In the beginning, I thought I had broken the Internet. My original file (of all the artists at the Tate Modern) in Gephi did nothing… my computer fan just spun ’round and ’round until I had for force quit and shut down*. Distraught — remember my beautiful data columns from the last post?! — I gave myself some time away from the project to collect my thoughts, and realized that in my haste to visualize some data! I had forgotten the basics.

Instead of re-inventing the wheel by creating separate gephi import files for nodes and edges I went to Table2Net and treated the data set as related citations, as I aimed to create a network after all. To make sure this would work I created a test file of partial data using only the entries for Joseph Beuys and Claes Oldenberg. I set the uploaded file to have 2 nodes: one for ‘artist’, the other for ‘yearMade’. The Table2Map file was then imported into gephi.

Screen Shot 2014-11-12 at 9.28.37 PM

Image 2: the first viz, using a partial data set file; a test.

I tinkered with the settings in gephi a bit — altering the weight of the edges/nodes and the color. I set the visualization as Fruchterman-Reingold and voila!, image 2:

With renewed confidence I tried the “BIG” data set again. Table2Net took a little bit longer to export this time. But eventually it worked and I went through the same workflow from the Beuys/Oldenberg set. In the end, I got image 3 below (which looks absolutely crazy):

Screen Shot 2014-11-12 at 9.34.07 PM

Image 3: OOPS, too much data, but I’m not giving up.

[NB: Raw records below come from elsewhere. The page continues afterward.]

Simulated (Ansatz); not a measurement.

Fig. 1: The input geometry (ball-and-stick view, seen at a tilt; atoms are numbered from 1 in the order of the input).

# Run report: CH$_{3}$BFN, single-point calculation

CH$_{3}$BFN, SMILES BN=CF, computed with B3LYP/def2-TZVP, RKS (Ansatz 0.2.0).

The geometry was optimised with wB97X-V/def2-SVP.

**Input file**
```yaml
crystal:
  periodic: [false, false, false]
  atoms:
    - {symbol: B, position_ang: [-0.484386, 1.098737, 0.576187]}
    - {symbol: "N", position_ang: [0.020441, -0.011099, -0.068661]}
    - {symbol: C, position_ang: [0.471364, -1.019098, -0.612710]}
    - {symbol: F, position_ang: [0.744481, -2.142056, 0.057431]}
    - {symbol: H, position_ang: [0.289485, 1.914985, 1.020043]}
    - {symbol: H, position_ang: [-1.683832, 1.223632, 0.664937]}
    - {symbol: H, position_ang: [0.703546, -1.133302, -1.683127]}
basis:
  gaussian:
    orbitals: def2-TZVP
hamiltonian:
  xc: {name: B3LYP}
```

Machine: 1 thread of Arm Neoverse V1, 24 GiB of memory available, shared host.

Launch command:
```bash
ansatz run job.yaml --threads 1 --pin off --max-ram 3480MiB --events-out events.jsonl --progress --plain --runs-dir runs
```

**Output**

To image 3’s credit, watching the actual PDF load is amazing: it slowly opens (at least on my computer) and layers each part of the network, which eventually end up beneath the mass amounts of labels — artist name AND year — that make up the furry looking square blob pictured here. You can see the network layering process yourself by going to the figshare file set and downloading this file.

I then knew two things: little data and “BIG” data need to be treated differently. There were approximately 69,000 rows in the “BIG” data set, and only about 600 rows in the little data set. Remember, I weighted the nodes/edges for Image 2 so that thicker lines represent more connections, hence there not being 600 connecting lines shown.

Removing labels definitely had to happen next to make the visualization legible, but I wanted to make sure that the data was still representative of its source. To accomplish this, I used the map display ForceAtlas and ran it for about 30 seconds. As time passed, the map became more and more similar to my original small data set visualization — with central zones and connectors. Though this final image varies from the original visualization (image 2), the result (image 1) is more legible about itself.

Screen Shot 2014-11-12 at 9.52.56 PM

Image 4: Running ForceAtlas on what was originally image 3.

My major take-away: it’s super easy to misrepresent data, and documentation is important — to ensure that you can replicate yourself, that others can replicate you, and to ensure that the process isn’t just steps to accomplish a task. The result should be a bonus to the material you’re working with and informative to your audience.

I’m not quite sure what I’m saying yet about the Tate Modern. I’ll get there. Until then, take a look at where I started (if you haven’t already).

*I really need a new computer.

Tomorrow: Data Visualization II Workshop!

Hi folks!

Tomorrow’s Digital Praxis Workshop will be Data Visualization II!

I’m kind of freaking out about it.

This one will really take it to the next level, with an under-the-hood look at creating interactive visualizations using d3.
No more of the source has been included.